APNIC Pty Ltd.

10/01/2024 | Press release | Distributed by Public on 09/30/2024 19:33

RPKI: Deployed is better than perfect

Generated by AI.

Haya Schulmann and Niklas Vogel co-authored this work

Starting as an experimental technology in the mid-2000s, the Resource Public Key Infrastructure (RPKI) became a central component in the Internet and already affects a significant fraction of networks. Today, over 50% of announced prefixes are covered with Route Origin Authorizations (ROA), and about 25% of networks enforce Route Origin Validation (ROV).

Until recently, few outside the Internet operational, engineering, and research communities were aware of RPKI. That changed in September 2024 when the White House identified RPKI as the key component for securing Internet routing, pushing RPKI from niche to mainstream. It may be expected that mainstream technologies are fully mature, in particular, stable and secure. As a niche technology, RPKI developed organically in many small steps, each inching a bit closer to maturity. However, studies show that RPKI is far from being fully mature.

We review the problems and hurdles in RPKI specification, implementations, and deployments and discuss what these issues actually mean in practice. Can RPKI align with the expectations outlined in the White House roadmap? Did the White House push for adopting an immature technology, potentially doing more harm than good? Or did the White House promote the best available, good enough technology, motivating research and industry to speed up and put more resources behind improving RPKI?

Certainly, RPKI is not perfect, but is it good enough?

The answer, as we will explore, varies depending on one's viewpoint.

Challenges in RPKI specification, implementations, and deployments

Specification has conflicting and vague requirements

IETF defined about 40 RPKI-related RFCs, which are generally complementary so that each document addresses a specific aspect of the RPKI ecosystem. Although the multiple standards aim to address missing or vague details and guide the developers in implementing RPKI, their large number and often conflicting or vague requirements increase the complexity and hence the risk of bugs and vulnerabilities.

Vague or under-specified requirements can lead to routing instabilities, rejected routes, and even security vulnerabilities because the conflicting rules create small windows where a network could unintentionally accept hijacked prefixes or block legitimate ones.

RPKI software packages are not sufficiently stable and contain vulnerabilities

The RPKI specifications, RPKI software packages, and RPKI repository implementations are still not sufficiently stable and contain critical vulnerabilities. Overall, at least 53 vulnerabilities in RPKI software packages were disclosed, including persistent DoS, authentication bypass, cache poisoning, and remote-code-execution. While the large majority of these vulnerabilities were swiftly fixed, they still raise the question of the resilience of implementations and the potential existence of other zero days.

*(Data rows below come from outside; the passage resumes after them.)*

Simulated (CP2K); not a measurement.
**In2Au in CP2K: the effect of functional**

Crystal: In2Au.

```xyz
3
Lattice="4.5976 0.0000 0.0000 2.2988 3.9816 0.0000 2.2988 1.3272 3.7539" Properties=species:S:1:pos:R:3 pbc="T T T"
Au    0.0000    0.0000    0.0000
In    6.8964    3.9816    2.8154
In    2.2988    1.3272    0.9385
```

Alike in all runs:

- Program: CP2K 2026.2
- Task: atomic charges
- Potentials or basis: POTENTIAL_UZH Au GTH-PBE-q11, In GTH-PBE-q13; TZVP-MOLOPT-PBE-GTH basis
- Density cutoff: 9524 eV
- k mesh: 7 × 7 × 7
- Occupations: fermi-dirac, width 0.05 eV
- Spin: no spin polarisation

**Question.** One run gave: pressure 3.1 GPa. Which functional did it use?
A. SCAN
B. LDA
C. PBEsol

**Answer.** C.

While we expect that software security will increase in the future, with improved secure coding patterns and the growing availability of tooling for developers to test their software, the current state of software security in RPKI makes it attractive for attackers, with the relative abundance of vulnerabilities that have potentially devastating consequences for RPKI validation and might even open a backdoor into the local network running the vulnerable software component.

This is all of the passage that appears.